Hands-On With Silicon Motion's New SSD Controller

Fantastic sequential read and write performance is a trademark of modern SSDs. To measure it, we use incompressible data over a 16 GB LBA space, then test at queue depths from one to 16. We're reporting these numbers in binary (where 1 KB equals 1024) instead of decimal numbers (where 1 KB is 1000 bytes). When necessary, we're also limiting the scale of the chart to enhance readability.

128 KB Sequential Read

Silicon Motion's platform comes out swinging. We're showing data from the last few 128 GB-class drives for comparison, and it looks like SanDisk's Extreme II 120 GB is the most similar. Perhaps that shouldn't be surprising, since both SSDs share Flash Forward's eX2 Toggle-mode NAND in common. Despite their different controllers (the Extreme II employs Marvell's 9187 eight-channel processor), both drives are nearly identical as we step through higher queue depths. Bear in mind the chart scaling; for better separation, the scale is limited.

128 KB Sequential Write

Keep in mind that the 120 GB 840 EVO and 120 GB M500 sport half as many dies as the other SSDs in this chart. Crucial's M500 plods along near 130 MB/s, which is where the EVO would be as well if it weren't for its emulated SLC write buffer. SanDisk's Extreme II and the Silicon Motion platform both peak around the same throughput, though the reference platform starts off lower with just one command in its queue. That could be explained by the four-channel design. SanDisk's Ultra Plus 128 GB slots in under Silicon Motion's sample.

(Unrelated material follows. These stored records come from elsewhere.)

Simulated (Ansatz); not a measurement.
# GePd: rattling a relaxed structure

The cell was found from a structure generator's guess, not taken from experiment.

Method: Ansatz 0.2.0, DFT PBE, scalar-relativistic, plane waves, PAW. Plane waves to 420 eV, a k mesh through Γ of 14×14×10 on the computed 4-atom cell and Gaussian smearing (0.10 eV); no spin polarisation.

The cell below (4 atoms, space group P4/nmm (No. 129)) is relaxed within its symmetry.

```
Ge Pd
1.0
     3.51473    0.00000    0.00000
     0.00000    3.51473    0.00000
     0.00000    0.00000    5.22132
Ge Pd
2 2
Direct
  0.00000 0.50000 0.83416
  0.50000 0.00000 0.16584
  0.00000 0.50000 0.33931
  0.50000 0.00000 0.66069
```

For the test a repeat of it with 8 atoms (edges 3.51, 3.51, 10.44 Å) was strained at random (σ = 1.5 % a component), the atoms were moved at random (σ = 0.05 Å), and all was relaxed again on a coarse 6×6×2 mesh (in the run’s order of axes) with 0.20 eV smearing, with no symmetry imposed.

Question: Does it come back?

Here's a break-down of the maximum observed 128 KB sequential read and write performance with Iometer:

Silicon Motion's drive finds shelter amongst a rash of mid-pack 256 GB drives. It may be too simplistic to say this, but SATA 6Gb/s-based SSDs using similar flash generally lay down similar sequential write speeds. This chart lends some evidence to that, though it's not universally true. Take the Vector, for instance. While writing up to half of the drive's capacity happens at or near 500 MB/s, the second half is written at 50% of that speed (in one sitting, at least). That's an example of clever and firmware tricks companies like OCZ are using to differentiate their products in a highly competitive environment.

The maximum read speeds reflect an astonishing lack of diversity. With most modern flash and the SATA 6Gb/s interface, you tend to see 500 MB/s+ ceilings. The m4 256 GB actually has the lowest sequential read speeds of this bunch, but it was quite a bit lower at launch. The bump up to 500 MB/s had a lot to do with the 0009 firmware update that changed the m4's initially mild-mannered nature. At least, that's how we remember it.